APE! - 1991 [12-inch] (Cover Artwork)


1991 [12-inch] (2012)

Transient Housing

On their second full-length LP, Philadelphia's self-aware grunge aficionados APE! have doubled-down on their particular brand of pleasantly heavy, psychedelic stoner rock. Carried upon the backs of a walloping rhythm section, this seeming trio out-of-time has stumbled upon the fountain of sound that Dinosaur Jr. keep using to fill up their buckets of cred.

The opening track, "1991," is the lone instrumental, a layered highlight reel for phased and filtered wah-soloing, but it sets a theme for what's to come: eight tracks of visceral yelping (in the style of the Meat Puppets and Mudhoney), occasional crooning and digressions into the lost art of pedal-modified guitar noodling. One quickly realizes, however, that the true speed of the band is found in the thrashy pair of the next two tracks, "Summer Rambo" and "Social Punishment Theory," and perfected in the air-drum inducing "Vile English."

"Foghat Continued" is exactly what it purports to be–or rather, Foghat as covered by Queens of the Stone Age–and is still a surprisingly refreshing boogie-rock interlude (faithful even to the '70s-era backing vocals singing "Lolita"). This is also the first legitimate stab at inside-voice singing the band has ever taken, but whatever winking irony they wrapped themselves in to take a crack at it pays off later on a pair of side two tracks.

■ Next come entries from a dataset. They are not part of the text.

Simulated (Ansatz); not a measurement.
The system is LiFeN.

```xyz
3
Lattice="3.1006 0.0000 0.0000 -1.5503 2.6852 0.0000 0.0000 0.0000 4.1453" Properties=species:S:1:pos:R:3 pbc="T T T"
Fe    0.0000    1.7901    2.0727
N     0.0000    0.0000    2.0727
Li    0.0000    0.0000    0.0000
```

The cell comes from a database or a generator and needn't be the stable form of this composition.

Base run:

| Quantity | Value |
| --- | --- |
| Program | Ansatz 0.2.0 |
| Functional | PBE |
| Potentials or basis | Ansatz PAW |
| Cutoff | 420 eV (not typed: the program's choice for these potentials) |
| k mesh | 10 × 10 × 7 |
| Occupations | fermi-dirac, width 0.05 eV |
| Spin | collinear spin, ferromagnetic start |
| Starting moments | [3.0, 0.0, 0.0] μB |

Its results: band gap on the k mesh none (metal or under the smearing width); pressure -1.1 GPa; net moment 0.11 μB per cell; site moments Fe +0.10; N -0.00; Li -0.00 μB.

Just as you expect the album to peter out into a series of psychedelic, distorted drones following "Noisy Beast," the wonderfully rich and clear-as-day vocals of "Kindness Equals Weakness" kick in. Definitely one of the album's best tracks, this mid-tempo ballad opens with another phased-out guitar solo, reminiscent of Ween's "A Tear for Eddie," but morphs into 90 seconds of barn-torching setup for the finale, "Mountain Man Victory Song," a charmingly apocalyptic tune.

APE! have recorded a real rock and roll album in the most base, pleasing sense of the phrase. While they're not as riffy as Kyuss, or melodic and lyrically crafty as Dinosaur Jr., they've matured from their first record, The Dirger, and delivered a fun, boogie-thrashing set. If this trajectory holds, there's more throwback goodness to come.